For the uninitiated, the Urban Iditarod is an event where young people dress up in costumes (equivalent of 'dogs') and push shopping carts (the 'sled') full of beer and other sundries through a city, causing a ruckus and having fun. It's pretty big in Portland and is similar to San Fran's Bay to Breakers. I've been going to the LA version for the past few years and was lucky (?) enough to survive another experience earlier this month.
The day begins at a predetermined meeting point in Marina del Rey. It's barely noon and dozens of chuggers have showed up in borderline tasteless clothing.
My costume was not nearly as creative. I always knew Gingy was a lush. Within 30 minutes, wine bladders have been slapped and beers been shotgunned. The meeting spot is packed and it's time to begin the march.
With cheap alcohol running through everyone's veins and amid loud cries of "MUSH! MUSH! MUSH!", the 'race' is on.
The first stop is a bar a short run away. The management is not happy with our presence and tries to get rid of the crowd by employing a megaphone and blathering some nonsense about "private property." What a jerk. Some helpful Iditaroders inform him that the only way to get the group to disperse is to begin a countdown chant. Sure enough, after some people start yelling "THREE...TWO...ONE....MUSH!!!!!!!" we're off and running through the Venice canals to our next destination.
Ever wanted to know what a giant crowd of random costumed drunk 20-somethings looks like from the balcony of an apartment complex next to the Venice Boardwalk? Here it is!
From this vantage, we have: some Pamplona bull-runners, Greenman from It's Always Sunny, pilgrims, Pacman and ghosts, cross-dressers, and God knows what with that gold crucifix.
The drinking and general debauchery continues at this stop and at the next, a grass patch across from a bar on the Boardwalk.
The bad decisions start to mount at this point. A young lass, dressed as Snooki from Jersey Shore, thinks it'd be advisable to imbibe a mystery drink from a turkey baster.
This mingling is short-lived, though. Somebody called the cops and it's time to bounce.
Which is a real shame because this dude showed up with a parrot.

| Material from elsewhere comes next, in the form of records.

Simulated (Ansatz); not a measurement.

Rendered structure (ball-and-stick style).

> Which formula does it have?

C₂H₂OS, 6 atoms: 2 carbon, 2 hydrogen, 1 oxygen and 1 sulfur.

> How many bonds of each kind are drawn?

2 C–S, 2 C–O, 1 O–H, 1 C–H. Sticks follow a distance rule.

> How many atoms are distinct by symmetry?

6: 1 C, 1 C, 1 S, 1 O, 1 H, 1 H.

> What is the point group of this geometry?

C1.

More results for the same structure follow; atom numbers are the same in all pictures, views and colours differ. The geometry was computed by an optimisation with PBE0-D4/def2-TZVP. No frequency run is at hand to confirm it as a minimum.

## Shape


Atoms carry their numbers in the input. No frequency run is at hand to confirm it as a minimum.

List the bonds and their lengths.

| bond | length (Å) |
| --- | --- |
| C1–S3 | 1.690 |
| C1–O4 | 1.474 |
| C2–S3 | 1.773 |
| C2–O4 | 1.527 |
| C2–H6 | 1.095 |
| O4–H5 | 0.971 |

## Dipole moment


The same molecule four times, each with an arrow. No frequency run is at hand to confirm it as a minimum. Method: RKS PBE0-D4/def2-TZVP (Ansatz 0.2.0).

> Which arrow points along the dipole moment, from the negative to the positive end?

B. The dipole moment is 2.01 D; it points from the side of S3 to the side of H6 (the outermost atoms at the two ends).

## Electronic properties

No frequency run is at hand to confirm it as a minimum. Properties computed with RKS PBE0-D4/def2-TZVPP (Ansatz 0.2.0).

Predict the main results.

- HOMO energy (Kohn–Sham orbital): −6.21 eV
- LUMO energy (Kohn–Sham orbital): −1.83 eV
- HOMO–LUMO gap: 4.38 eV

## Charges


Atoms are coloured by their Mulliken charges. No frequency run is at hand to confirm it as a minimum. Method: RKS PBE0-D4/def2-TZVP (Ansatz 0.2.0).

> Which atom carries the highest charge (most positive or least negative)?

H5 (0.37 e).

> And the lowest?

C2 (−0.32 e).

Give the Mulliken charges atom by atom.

The last stop is at a dog park. This stop would be a quick one. Remember Snooki from before? Well, she ended up not having a very good day after taking that turkey baster shot.
Once we all saw the handcuffs, nobody was in the mood to join Snooki in the clink so we took off. A good time was had by all, in any case. And I do recommend checking out the event if your city has one. Just don't drink out of a turkey baster and everything should be fine.